Khalid Hasan
SAADAT HASAN MANTO: NOT OF BLESSED MEMORY
I met Manto only twice, something I have always regretted because he was a man after my own heart. We could have been friends.
The first time I met him was in the summer of 1952. I had travelled from Sialkot with our cricket team. We were on our way to Quetta to play a few matches. Our team was to leave in the evening. We had a whole day to kill in Lahore. I remember suggesting to my friend Khwaja Mahmood Anwar who, like me, had read everything Manto had written, that we should go to Manto's house.
I recall the day clearly. We first went to Mcleod Road and got a shave in a barber shop, I think, by straight-razored, no-nonsense Amritsaris. We also had our shoes polished. Then we stepped into a small tea shop and drank hot, steaming cups of tea. And after that to a cigarette shop to buy a tin of State Express 555 cigarettes to present to Manto. It is a pity they no longer sell cigarettes in tins of fifty. Like many good things, this too has gone out of vogue.

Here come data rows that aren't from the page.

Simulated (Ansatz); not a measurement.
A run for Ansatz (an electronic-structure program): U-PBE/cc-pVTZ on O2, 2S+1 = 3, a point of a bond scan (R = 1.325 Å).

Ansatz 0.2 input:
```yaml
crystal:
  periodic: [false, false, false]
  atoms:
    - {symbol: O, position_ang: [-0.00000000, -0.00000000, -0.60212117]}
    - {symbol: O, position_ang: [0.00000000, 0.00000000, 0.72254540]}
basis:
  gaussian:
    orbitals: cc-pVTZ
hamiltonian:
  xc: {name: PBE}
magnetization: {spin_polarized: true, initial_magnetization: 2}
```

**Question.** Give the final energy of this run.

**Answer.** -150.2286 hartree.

We walked to Laxmi Mansions where we knew Manto lived. It was quite early in the morning. We were a bit unsure how we would be received. We had no appointment and we did not know anyone who actually knew Manto. But we were so immersed in his stories that we felt as if we were going to see someone we had known intimately for a long time.
We found the Laxmi Mansions quite easily. We asked a boy, who was playing outside, where Saadat Hasan Manto lived. He pointed to a flat on the ground floor. We knocked and a woman answered. I think it was Safia, Manto1s wife. We said we had come from Sialkot to call on Manto for a few minutes. She showed us in and asked us to wait. It was a small, clean living room with sofas, chairs and tables. We sat down waiting for Manto to materialize.
He appeared a few minutes later, neatly dressed in starched white kurta and pyjamas. We rose, told him our names, apologizing for our early and unexpected call. He shook hands with us and asked us to sit down. I presented the cigarettes to him which he took. He unscrewed the lid, sniffed the aroma and took a cigarette which he lit with, what seemed to me, trembling fingers. "You can't get these now easily," he said in his clear voice. I always like to hear Punjabi spoken by Amritsaris. It has a purity and richness denied to other regions of the Punjab. Manto was typical in that sense.